Cattle futures rose on Monday as traders were buoyed by steadying prices in the cash market.
Expectations that high prices between feedyards and meatpackers could tumble have so far amounted to little, with sales still averaging above futures prices. That has given traders confidence that futures contracts have further room for gains, which rose for their fourth consecutive session on Monday.
April live cattle futures rose 105 to $121, the June contract gained 50 to $112, and April feeders gained 155 to $135.
Hog futures, however, were unchanged on Monday. April lean hog futures closed at 63.32, and the May contract gained 35 to 69.35.
Grain futures bounced Monday, on the eve of a government supply-and-demand report that was expected to forecast increasing supplies.

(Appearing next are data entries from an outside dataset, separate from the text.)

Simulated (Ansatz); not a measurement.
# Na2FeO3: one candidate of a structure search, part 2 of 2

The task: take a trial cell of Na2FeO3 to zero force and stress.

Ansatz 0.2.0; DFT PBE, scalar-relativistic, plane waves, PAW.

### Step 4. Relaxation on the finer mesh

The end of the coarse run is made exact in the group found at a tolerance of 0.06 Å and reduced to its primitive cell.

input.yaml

Corn futures found some strength on heavy rains in Argentina, which have delayed the local corn harvest, while rains in the U.S. are also complicating early planting.
But those weather troubles aren’t expected to change the broader outlook of rising grain and oilseed supplies that USDA is expected to confirm in a report today.
Wheat futures rose, as regulatory data on Friday showed managed funds increasing their short positions. Soybeans, however, were steady on Monday as traders will be closely watching the USDA’s domestic ending stocks estimate for 2016-2017, which analysts surveyed by The Wall Street Journal expect at 447 million bushels, up from its previous estimate of 435 million.
May corn rose 7 ½ to $3.67 May Chicago wheat rose 4 ¾ to $4.28, May KC wheat gained 3 ¾ to $4.25, and May soybeans closed at $9.41, down ¼.
Cotton futures started the week with a big bounce, with the May contract gaining 169 to 75.15, and July jumping 134 to 76.81.
Oil futures are on their longest winning streak since August as production outages in Libya and Canada, and concerns related to last week’s U.S. airstrike in Syria add further fuel to a rally.
Prices hit fresh one-month highs, the latest peak in a rally that has gone almost uninterrupted for two weeks. May crude gained 84 cents to $53.08 a barrel, Gasoline futures rose 1.19 cents to $1.75 a gallon, Diesel futures rose 1.89 cents to $1.64 a gallon.
Natural-gas futures fell Monday, continuing a small retreat from 2 1/2-month highs as analysts say mild weather may limit demand and the market’s ability to keep rallying.
May Natural gas fell 2.3 cents to $3.23.
On Wall Street, stocks ended a choppy session up slightly on Monday as gains in energy shares offset losses in financials ahead of bank quarterly earnings this week. The Dow gained 2 to 20,658, the Nasdaq closed at 5,880, up 3 and the S&P 500 gained 1 to 2,357.